Re: [RFC PATCH v4 5/7] KVM: x86: add vCPU scoped toggling for disabled exits

Sean Christopherson <seanjc@xxxxxxxxxx> · Wed, 20 Jul 2022 19:30:25 +0000

On Wed, Jul 20, 2022, Kechen Lu wrote:
> > > @@ -6036,14 +6045,17 @@ int kvm_vm_ioctl_enable_cap(struct kvm kvm,
> > >                       break;
> > >
> > >               mutex_lock(&kvm->lock);
> > > -             if (kvm->created_vcpus)
> > > -                     goto disable_exits_unlock;
> > > +             if (kvm->created_vcpus) {
> > 
> > I retract my comment about using a request, I got ahead of myself.
> > 
> > Don't update vCPUs, the whole point of adding the !kvm->created_vcpus
> > check was to avoid having to update vCPUs when the per-VM behavior
> > changed.
> > 
> > In other words, keep the restriction and drop the request.
> > 
> 
> I see. If we keep the restriction here and not updating vCPUs when
> kvm->created_vcpus is true, the per-VM and per-vCPU assumption would be
> different here? Not sure if I understand right:
> For per-VM, we assume the per-VM cap enabling is only before vcpus creation.
> For per-vCPU cap enabling, we are able to toggle the disabled exits runtime.

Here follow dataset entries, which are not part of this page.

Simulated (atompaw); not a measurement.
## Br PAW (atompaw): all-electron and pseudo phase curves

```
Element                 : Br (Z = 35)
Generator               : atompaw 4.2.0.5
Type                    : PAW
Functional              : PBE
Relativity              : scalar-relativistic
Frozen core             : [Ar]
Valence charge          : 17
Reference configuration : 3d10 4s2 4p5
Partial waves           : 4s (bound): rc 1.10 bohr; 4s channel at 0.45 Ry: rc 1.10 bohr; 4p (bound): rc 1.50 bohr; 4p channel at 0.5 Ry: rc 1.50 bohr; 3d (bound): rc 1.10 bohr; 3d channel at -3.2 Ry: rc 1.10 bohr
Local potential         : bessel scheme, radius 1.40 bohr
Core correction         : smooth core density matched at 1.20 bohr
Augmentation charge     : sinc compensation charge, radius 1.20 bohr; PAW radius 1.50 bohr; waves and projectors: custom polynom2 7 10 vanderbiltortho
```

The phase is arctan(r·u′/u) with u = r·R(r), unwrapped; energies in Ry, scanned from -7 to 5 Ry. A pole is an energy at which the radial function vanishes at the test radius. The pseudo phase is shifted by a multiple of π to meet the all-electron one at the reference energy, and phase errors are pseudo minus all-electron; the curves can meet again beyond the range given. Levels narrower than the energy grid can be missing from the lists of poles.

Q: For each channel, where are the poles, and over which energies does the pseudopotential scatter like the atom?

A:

Yep.  The main reason being that there's no use case for changing per-VM settings
after vCPUs are created.  I.e. we could lift the restriction in the future if a
use case pops up, but until then, keep things simple.

> If I understand correctly, this also makes sense though.

Paging this all back in...

There are two (sane) options for defining KVM's ABI:

  1) KVM combines the per-VM and per-vCPU settings
  2) The per-vCPU settings override the per-VM settings

This series implements (2).

For (1), KVM would need to recheck the per-VM state during the per-vCPU update,
e.g. instead of simply modifying the per-vCPU flags, the vCPU-scoped handler
for KVM_CAP_X86_DISABLE_EXITS would need to merge the incoming settings with the
existing kvm->arch.xxx_in_guest flags.

I like (2) because it's simpler to implement and document (merging state is always
messy) and is more flexible.  E.g. with (1), the only way to have per-vCPU settings
is for userspace to NOT set the per-VM disables and then set disables on a per-vCPU
basis.  Whereas with (2), userspace can set (or not) the per-VM disables and then
override as needed.